As specified, Galveston is not Turing complete. Some level of Turing completeness may be achieved with a willing human operator (able to store data, and enact decisions based on the encoded instructions) or a sufficiently featured interpreter able to perform similar functions based on some chosen conventions. One of the main purposes of this language was to explore these roles, and interactivity between systems. A Galveston program may be thought of as a self-referential function, requiring external encoding conventions to be interpreted correctly.

As a game theoretical game

A Galveston run may be thought of as a formal 'game' between two players. The g(x) Galveston ω-word represents the strategy of player 2, and the operator entity is player 1. Player 1 can play literally any strategy, but there should be some formal definition whereby winning strategies are only those that represent valid computations. Player 1 is strongly encouraged to play x = 0 as their first move, but can play anything. (It follows that all winning strategy outputs will have the same finite-prefix substring.)

Even without relying on player 1 to act as a memory store, Galveston should be able to represent all possible programs executable on bounded storage machines (therefore is equivalent to a FSM) but additionally is able to execute additional programs. A trivial example of this class of programs executable on this kind of system but not on a BSM is counting to infinity. This can be represented in Galveston as a program which outputs each symbol from Σ in order (which is equivalent to one that outputs line-feed separated base-10 representations of all natural numbers).

As an abstract machine, control flow is always the ultimate responsibility of player 1. Specific decision points are marked by the spec (NULL), and there is always a well defined default next move for player 1 (x + 1), and additionally the potential for suggestions and branch possibilities or jumps by convention, but at any turn player 1 is free to play an arbitrary x (which will likely break computation, and result in a loss).

Oracles

This language is able to represent theoretical oracles (at least an oracle, if not a full wikipedia:oracle machine).

An oracle maps x ∈ ℕ to some T/F answer for all values of x. An ω-word over sub-alphabet {vT, vF} ⊂ Σ represents exactly that. All possible 2 (or more)-symbol oracles are words in the Galveston ω-language. This suggests super-Turing completeness.

This model of computation could be compared and contrasted with a read-only Turing machine, since Galveston most definitely does not possess a write head (unless player 1 brings one to the table).

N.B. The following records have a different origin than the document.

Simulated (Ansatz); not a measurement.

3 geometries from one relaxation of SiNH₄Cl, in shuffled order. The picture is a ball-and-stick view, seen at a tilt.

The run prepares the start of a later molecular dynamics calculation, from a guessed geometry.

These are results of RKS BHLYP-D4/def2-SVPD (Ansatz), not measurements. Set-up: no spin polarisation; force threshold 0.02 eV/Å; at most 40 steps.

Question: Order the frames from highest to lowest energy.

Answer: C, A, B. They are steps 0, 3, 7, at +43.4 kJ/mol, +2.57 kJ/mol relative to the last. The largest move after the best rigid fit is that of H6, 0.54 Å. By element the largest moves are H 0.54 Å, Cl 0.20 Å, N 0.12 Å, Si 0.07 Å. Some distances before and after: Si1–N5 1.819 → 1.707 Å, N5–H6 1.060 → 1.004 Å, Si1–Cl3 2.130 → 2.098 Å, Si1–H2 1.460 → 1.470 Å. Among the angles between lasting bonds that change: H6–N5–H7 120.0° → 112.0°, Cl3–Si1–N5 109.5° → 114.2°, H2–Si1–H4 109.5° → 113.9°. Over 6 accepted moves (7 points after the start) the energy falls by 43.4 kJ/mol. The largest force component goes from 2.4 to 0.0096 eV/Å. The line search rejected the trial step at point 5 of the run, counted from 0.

The problem with determining a computational class equivalence for this language is that this specification defines more of a game-theoretical game, with a deterministic strategy specified for one player (g(x), 'player 2' or the system player, where the ω-word defines a deterministic strategy). This seems related to, but not equivalent to a computational model. The overall computational ability arises from the interactions of both players, and the attributes of player 1 are not part of the spec, and can vary. The concept of 'conventions' allow the system player to potentially control the actions of the other player, but that is deliberately neither strict nor well defined. It is perhaps interesting that which player provides the most computational ability is not clear (in the theoretical Oracle case it is the system than provides the 'super'-TC power by proving infinte oracle data). Defining the possible roles for each player formally and how those relate to computation may be an interesting exercise.

All interactive languages could be analysed using a similar framework, and in some sense all useful programming languages require a non-system player 1, and conventions for choosing inputs and interpreting outputs.